Opinion by David A. Lien
Duluth News Tribune: 8/6/25
In 1909, Spanish-American War veteran and Medal of Honor recipient President Theodore Roosevelt established the Superior National Forest “for the use and benefit of the people.” Since then millions of us have traveled to its Boundary Waters — the largest wilderness east of the Rockies and north of the Everglades — to camp, hike, hunt, fish, and paddle. It’s one of the world’s 50 greatest destinations, according to National Geographic , and is known as “America’s Wilderness.”

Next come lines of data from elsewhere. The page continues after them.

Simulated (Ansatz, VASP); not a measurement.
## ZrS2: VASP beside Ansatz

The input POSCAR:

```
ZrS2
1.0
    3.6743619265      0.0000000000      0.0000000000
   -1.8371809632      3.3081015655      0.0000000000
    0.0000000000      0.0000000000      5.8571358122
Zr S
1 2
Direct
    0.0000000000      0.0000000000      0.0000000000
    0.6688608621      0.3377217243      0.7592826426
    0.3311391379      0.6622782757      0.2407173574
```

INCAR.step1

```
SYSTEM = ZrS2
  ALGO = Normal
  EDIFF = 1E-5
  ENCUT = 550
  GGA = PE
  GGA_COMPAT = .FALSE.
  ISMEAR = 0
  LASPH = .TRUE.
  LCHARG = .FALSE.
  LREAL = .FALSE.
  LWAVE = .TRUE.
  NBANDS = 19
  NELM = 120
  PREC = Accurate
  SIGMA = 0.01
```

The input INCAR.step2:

Bill Rom, a U.S. Navy veteran, opened Canoe Country Outfitters in Ely in 1946 and became a leader in the fight for the federal Wilderness Act, which passed in 1964. He conceived of the outfitting business while serving in the Navy during World War II as an antidote to his piercing homesickness for northern Minnesota’s wild lake country. Both Roosevelt and Rom were vilified for advocating on behalf of our wild public lands, waters, and wildlife, but we have them (and many others) to thank for our great public-lands estate.

Today’s veterans are following in their footsteps, defending the Superior National Forest and Boundary Waters Canoe Area Wilderness from a proposal by Chilean billionaires (Antofagasta) to mine sulfide-ore deposits in the region. This sulfide-mining proposal threatens the very lifeblood of the Boundary Waters and northern Minnesota: clean water.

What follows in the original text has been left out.